Spanish energy giant fined 9 billion pesos for violating electricity law

The Spanish energy company Iberdrola has been fined more than 9 billion pesos for violating a now-defunct electricity law.

The Energy Regulatory Commission (CRE), an ostensibly autonomous federal body, fined the firm 9.14 billion pesos (US $464.2 million) for violating the Public Electricity Service Law (LSPEE), which was repealed in 2013.

According to the CRE, Iberdrola sold electricity directly to customers that didn’t appear on permits issued while the LSPEE was still in effect. It supplied power generated at its Dulces Nombres plant in Nuevo León to “simulated” partners between January 2019 and June 2020, the CRE said.

The newspaper Reforma reported that the fine imposed on the company is equivalent to 56.4% of Iberdrola México’s income in the first quarter of 2022.

Óscar Ocampo, an energy expert with the Mexican Institute for Competitiveness (IMCO), a think tank, said the fine is the largest ever issued to a participant in Mexico’s energy sector.

He said it would generate uncertainty in the sector and predicted that Iberdrola – which President López Obrador holds up as an example of what he calls unscrupulous foreign firms that have “looted” the country – would challenge it.

“Iberdrola will probably defend itself and it will be a long [legal] process,” Ocampo said. “… It won’t have to pay out the money, at least not in the short term.”

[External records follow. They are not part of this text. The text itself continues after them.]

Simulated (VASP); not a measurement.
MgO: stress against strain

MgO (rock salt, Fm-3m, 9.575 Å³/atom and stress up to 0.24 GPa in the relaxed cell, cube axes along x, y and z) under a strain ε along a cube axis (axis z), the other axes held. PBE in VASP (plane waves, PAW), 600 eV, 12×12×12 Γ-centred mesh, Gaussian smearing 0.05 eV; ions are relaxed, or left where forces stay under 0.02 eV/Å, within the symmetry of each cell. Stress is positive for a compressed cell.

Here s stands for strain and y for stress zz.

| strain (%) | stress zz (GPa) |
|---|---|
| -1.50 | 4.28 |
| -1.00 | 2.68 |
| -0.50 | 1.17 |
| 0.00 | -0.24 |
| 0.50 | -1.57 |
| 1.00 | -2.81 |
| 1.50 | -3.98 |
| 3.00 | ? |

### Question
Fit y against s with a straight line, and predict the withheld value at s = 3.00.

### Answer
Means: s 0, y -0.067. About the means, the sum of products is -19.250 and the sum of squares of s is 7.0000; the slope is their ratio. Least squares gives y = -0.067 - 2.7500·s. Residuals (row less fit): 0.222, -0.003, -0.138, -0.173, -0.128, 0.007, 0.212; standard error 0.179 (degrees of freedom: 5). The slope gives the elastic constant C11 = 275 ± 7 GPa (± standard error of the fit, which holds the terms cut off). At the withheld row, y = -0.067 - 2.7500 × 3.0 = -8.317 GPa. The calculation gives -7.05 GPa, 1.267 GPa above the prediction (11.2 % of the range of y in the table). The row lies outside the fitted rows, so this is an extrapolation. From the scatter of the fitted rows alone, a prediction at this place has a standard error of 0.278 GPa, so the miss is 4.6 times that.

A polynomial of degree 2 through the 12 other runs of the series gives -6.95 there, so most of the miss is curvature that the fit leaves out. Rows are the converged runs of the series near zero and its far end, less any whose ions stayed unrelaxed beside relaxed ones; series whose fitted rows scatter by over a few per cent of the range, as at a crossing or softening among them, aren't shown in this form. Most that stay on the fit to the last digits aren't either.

The IMCO energy coordinator raised concerns about the disproportionate size of the fine and the message it sends to other private energy companies, which have faced a hostile government since López Obrador took office in late 2018.

Writing in the El Economista newspaper, columnist and former federal lawmaker Gerardo Flores Ramírez said it was clear that the CRE’s “mega fine” was an “administrative outburst” from the federal government, “which has decreed that Iberdrola is an enemy that must be vanquished and destroyed if possible.”

For his part, López Obrador described the 9-billion-peso fine as “fair” and reiterated that “Mexico is not a land of conquest.”

“I had no knowledge [of the fine] because revenge isn’t my forte,” he said Saturday while touring northern Mexico.

Iberdrola, which has a presence in 15 states, is one of the largest private energy companies in the Mexican market, but its investment here fell to just US $16.1 million in the first quarter of 2022, a 93% decline compared to five years ago and a 60% drop in the space of a year.

In late 2020, Iberdrola threatened to stop investing in Mexico altogether due to a lack of clarity about how the government would treat foreign companies.

CEO Ignacio Galán said in late April that the company didn’t expect to invest heavily in Mexico in the near future, even though a proposed electricity reform that would have favored the state-owned Federal Electricity Commission over private firms failed to pass Congress.